Friday, 13 October 2023

Lady Day at Emerson's Bar and Grill, Belvoir Street Theatre, State Theatre company of South Australia and Melbourne theatre company, Belvoir Street Theatre, 14 Sept-15 Oct (subsequently Melbourne Theatre company 19 Oct-2 Dec

 

Belvoir's production of this show introduces Zahra Newman as Billie Holiday with care - coming onstage in full light, the lights descend when she sings the first notes of "What a Little Moonlight Can Do", and she sings in silhouette. Vocally, the resemblance is uncanny, so when the lights come up, she IS Billie Holiday. And for the next hour and a half, she remains the living embodiment of Billie Holiday in one of her final performances, in a Philidelphia club 

The show features her singing 14 classic songs with a three-piece band and talking to the audience between songs, inevitably talking about her career, blighted by a traumatic upbringing, racist incidents while touring, and a fall into drug addiction and alcoholism. It's a gripping performance, something that could easily become awkward or banal like any other biomusical, but in Newman's hands it's thrilling, lively, emotionally intense and a powerful production. 

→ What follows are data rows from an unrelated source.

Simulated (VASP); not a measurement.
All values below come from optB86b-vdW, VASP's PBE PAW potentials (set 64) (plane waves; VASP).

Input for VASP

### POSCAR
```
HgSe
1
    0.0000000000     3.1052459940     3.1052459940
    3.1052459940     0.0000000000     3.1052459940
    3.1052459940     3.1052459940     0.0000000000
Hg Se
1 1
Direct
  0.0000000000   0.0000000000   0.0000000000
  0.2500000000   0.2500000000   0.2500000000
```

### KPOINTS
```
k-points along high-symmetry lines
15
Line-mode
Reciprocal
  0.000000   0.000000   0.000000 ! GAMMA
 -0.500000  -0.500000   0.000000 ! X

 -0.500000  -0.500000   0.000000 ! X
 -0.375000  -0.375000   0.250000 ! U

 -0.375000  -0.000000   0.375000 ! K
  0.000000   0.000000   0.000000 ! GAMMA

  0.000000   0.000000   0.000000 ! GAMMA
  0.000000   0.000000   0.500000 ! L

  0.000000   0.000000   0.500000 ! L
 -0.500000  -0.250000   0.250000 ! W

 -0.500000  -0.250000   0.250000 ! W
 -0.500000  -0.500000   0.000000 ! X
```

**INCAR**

The role is a tour-de-force, but a highly challenging one. First, recapture one of the great voices of the 20th century. Then have the acting chops to tell her story, with only the occasional interruption or redirection from Kym Pulling's bandleader, in a style that suggests the emotional turmoil yet comes across with crystal-clear clarity. Newman is a thrilling presence on the high-wire, handling Lainie Robertson's challenging script with skill and power - seemingly loose and chaotic, but at the same time clear as a bell and insightful and making every emotion register. 

Kym Pulling's band is tight and sounds great throughout, and the combination of Alisa Peterson's beautiful set and Govin Ruben's lighting gives the event a great sense of period style - immersing us in the sense of time-traveling back to the late 50s in an intimate club environment (even down the lampshades hovering over the auditorium). It's a beautiful production that deserves to be widely seen.